March 2011, Volume 3, Issue 3
Check Your Calendars!!
Read Across America Day
Teen Tech Week
PLA Virtual Spring Symposium
Public Library Survey, closes March 31
March 30-April 2
School Library Month
National Poetry Month
School Library Survey, April 1- May 18
Money Smart Week®
South Dakota Library Week, April 10-16
National Library Week
National Preservation Week
Featured e-Resources of the Month
Resources to help you celebrate the holidays
Money Smart Week @ Your Library is April 2-9
Let your library cash in on participation in Money Smart Week, April 2-9.
Money Smart Week, sponsored by the Federal Reserve Bank of Chicago, seeks to promote financial literacy with special programs one week during April, Financial Literacy Month.
Examples of easy programming include sponsoring a Shredding Day, where the library provides a shredder (or several) for patron use or a Coupon Trade Day, where patrons bring in coupons to swap with others. More elaborate program examples are hosting speakers on identity theft prevention, budgeting, saving and other financial topics.
For more information on Money Smart Week, see Money Smart Week® @ Your Library.
Research services keep pace with legislative session
Have you ever wondered what happens during legislative session in the state documents department at the State Library? Every day around 11:00 a.m., staff makes a trip over to the State Capitol to the mailroom on the third floor. This is where the offices of the Legislative Research Council are, and the LRC staff produces many copies of every House and Senate bill, as well as House and Senate daily journals. Documents staff pick up 13 copies of these items every day that the legislature meets.
Upon returning to the library, bills and journals are separated and packaged for shipment to eight state documents depository libraries throughout the state. These are sent via courier on the same day that we pick them up from the Capitol. The State Library keeps two copies for our collections. More information about the process can be found on our website at SD State & Federal Government Publication Depositories.
Many of us in the research department also try to listen to the committee hearings in the mornings, and full House and Senate broadcasts in the afternoons as the various bills are debated. It is a great opportunity to learn about the process of how the proposed bills may or may not become law. But more importantly, it keeps us informed of the subject matter in case we get a request for research assistance related to one of the bills.
The State Library maintains a documents discussion list SDDOCS for information about South Dakota and U.S. government publications. Information on joining this list, or any of the lists maintained by the State Library, can be found at SD State Library LISTSERVs.
We always encourage legislators to stop in at the library, sign up for a library card, and hear about the collections, services and electronic resources the State Library offers.

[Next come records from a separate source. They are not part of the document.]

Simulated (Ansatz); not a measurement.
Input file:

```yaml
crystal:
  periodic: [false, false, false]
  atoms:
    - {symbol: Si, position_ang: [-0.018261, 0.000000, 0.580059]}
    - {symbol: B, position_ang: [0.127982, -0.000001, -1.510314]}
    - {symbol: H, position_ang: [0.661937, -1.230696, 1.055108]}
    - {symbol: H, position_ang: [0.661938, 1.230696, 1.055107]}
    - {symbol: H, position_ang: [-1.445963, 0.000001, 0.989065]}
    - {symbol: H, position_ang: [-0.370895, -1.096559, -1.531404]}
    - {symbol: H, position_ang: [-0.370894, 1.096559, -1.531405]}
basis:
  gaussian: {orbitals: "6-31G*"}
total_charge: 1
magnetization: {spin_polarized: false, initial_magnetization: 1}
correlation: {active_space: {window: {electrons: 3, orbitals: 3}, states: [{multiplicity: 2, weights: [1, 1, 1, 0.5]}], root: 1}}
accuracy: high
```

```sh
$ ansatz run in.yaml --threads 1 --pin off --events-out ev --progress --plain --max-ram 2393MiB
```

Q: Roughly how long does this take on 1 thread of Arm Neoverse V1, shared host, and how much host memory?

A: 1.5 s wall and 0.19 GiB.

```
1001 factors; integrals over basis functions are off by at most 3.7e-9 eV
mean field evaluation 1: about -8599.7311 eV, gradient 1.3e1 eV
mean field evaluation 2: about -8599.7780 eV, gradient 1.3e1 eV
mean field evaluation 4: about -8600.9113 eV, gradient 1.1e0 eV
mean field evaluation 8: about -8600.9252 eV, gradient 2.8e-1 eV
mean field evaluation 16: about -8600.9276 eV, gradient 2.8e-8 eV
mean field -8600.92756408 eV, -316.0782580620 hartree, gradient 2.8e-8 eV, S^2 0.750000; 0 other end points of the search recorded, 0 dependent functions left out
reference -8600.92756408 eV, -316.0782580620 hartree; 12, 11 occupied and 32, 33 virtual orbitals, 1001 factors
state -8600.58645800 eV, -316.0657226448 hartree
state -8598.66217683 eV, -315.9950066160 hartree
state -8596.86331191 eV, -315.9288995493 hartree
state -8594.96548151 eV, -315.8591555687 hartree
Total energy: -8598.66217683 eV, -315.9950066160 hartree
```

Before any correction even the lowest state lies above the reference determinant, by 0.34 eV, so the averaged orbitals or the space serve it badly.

Board Talk: Orientation benefits new board members
By Daria Bossman, Asst. State Librarian for Development Services
Do you remember the first library board meeting you attended? I sure do! I had been a librarian for decades and been on other boards, but I felt lost. I was appointed to a large regional library system. Simply put, I was lost in the jargon and adrift amidst very different and complex issues. I was handed a pile of files and welcomed to the group. That was the beginning and end of my “orientation.” I just hoped no one would discover my ignorance before I could hurry home to read and ask the director some questions in private. Still, it was months before I felt any degree of comfort and as I said, I was a professional librarian. I wondered how other folks managed. It was enough to make any well-meaning citizen run away screaming.
Have you ever thought about having an orientation for your new board members? I would strongly recommend you incorporate an orientation month in your normal procedures. It is a difficult task to minimize the reading materials a new board member will have to sort through. However, it is helpful if it is organized and consistent with the working knowledge other board members have.
Certainly a leisurely time to tour the library and introduce staff should be arranged. You might invite your current board members to come along. Most need a refresher course form time to time. Copies of the library’s mission, goals and strategic plan are helpful. Copies of your bylaws, library policies and procedures, a schedule of board meetings, copies of the most current budget accounting, recent annual reports or the latest monthly report should also be included in an orientation packet. The minutes of the last two meetings will assist the new board member in getting up to speed on current and pending issues. He or she should already have a copy of the list of expectations for a board member. This expectation list can be used in the interview and recruiting process. Board members need to be fully aware of what they have agreed to do. Serving on a library board can be a bit more demanding than many community boards.
Not everyone is a statistic buff, but current community statistics are something every board member should be briefed on at least once a year. I won’t quickly forget the board member who replied in shock to the librarian’s statement about serving the growing Hispanic population in the community. He replied in utter disbelief, “What minorities? Who are you talking about?” Until he was confronted with the statistics, he was “blind” and “deaf” to the needs of that growing group. Simply put, libraries and boards cannot serve their community’s needs if they are unfamiliar with the situation. Sometimes we make assumptions based on the community we knew years ago. Programming suggestions or resources purchased may seem inappropriate or unnecessary if we are not up-to-date on the current environment, needs and issues. Having new board members gives us an opportunity to enlighten and update our entire board so that a lively discussion can ensue and no one feels singled out or uncomfortable.
Next month we’ll discuss issues to which all board members need to become acquainted. Board members can respond to opportunities and understand where their library needs to go if they understand the larger context of technological and cultural changes. Even in the smallest of towns, there are huge needs and wonderful opportunities to effectively use the public library as a community resource for the benefit of the entire population.